Preventing Burgers to “Puff Up” When Cooked

Ever hear about making a “dimple” in your burger? I heard this a few years ago, when I began to get more food savvy. So why is there a need for making an indent in the center of the burger? Let’s first take a look at how the burger cooks.

When a burger is exposed to hear above 140F, the connective tissue in the meat shrinks, and causes the burger to puff up. A medium burger is cooked between an internal temperature of 140 – 150F. Hamburger is one of those meats that I would air on the side of being done. This is because the way that hamburger is made allows for microbiota to be diversified throughout the entire burger. The surface of the meat that is exposed to microorganisms is mixed in with the sterile center of the meat that has never been exposed to microorganisms. A steak, for instance, is a cut of meat that has an exterior that has been exposed to microorganisms, with a sterile center. A steak can be cooked on the less done side, and I feel safer with this cut of meat doing so.
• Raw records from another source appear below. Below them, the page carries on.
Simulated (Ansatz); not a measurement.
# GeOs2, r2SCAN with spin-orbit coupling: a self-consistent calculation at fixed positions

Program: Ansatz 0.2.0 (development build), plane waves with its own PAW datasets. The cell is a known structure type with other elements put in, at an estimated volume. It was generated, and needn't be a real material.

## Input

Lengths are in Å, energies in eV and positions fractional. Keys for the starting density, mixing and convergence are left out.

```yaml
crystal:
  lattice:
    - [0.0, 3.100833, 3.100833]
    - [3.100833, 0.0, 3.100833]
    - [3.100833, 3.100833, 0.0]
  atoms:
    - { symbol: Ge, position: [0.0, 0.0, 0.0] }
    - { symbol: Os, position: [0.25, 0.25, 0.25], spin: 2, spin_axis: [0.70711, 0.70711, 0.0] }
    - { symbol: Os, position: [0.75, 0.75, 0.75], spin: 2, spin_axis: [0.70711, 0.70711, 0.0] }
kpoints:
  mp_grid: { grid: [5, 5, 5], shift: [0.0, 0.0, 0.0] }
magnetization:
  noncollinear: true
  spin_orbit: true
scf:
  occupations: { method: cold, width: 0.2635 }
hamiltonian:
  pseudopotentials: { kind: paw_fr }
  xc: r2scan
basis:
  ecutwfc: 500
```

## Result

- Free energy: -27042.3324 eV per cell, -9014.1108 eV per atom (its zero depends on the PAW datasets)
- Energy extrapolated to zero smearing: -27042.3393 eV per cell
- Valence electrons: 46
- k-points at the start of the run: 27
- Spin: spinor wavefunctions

Alright, back to this “dimple”. By pressing a dimple in the center of the meat, it helps prevent the patty from puffing up as greatly, and allows for toppings to sit on top of the burger. The type of cooking method also affects the amount of dimpling. If a burger is cooked on a grill or broiler, the sides of the burger are exposed to heat to a greater extent. This causes the burger to shrink and puff up to a greater extent. If a burger patty is cooked on a stovetop, a dimple is not necessary, because the sides of the burger are exposed to heat at a much lower extent.

So there you have it! For your Summer cookouts, don’t forget to place a small indent in the center of your burger to prevent puffing up. It will allow you to really load on all of those delicious toppings!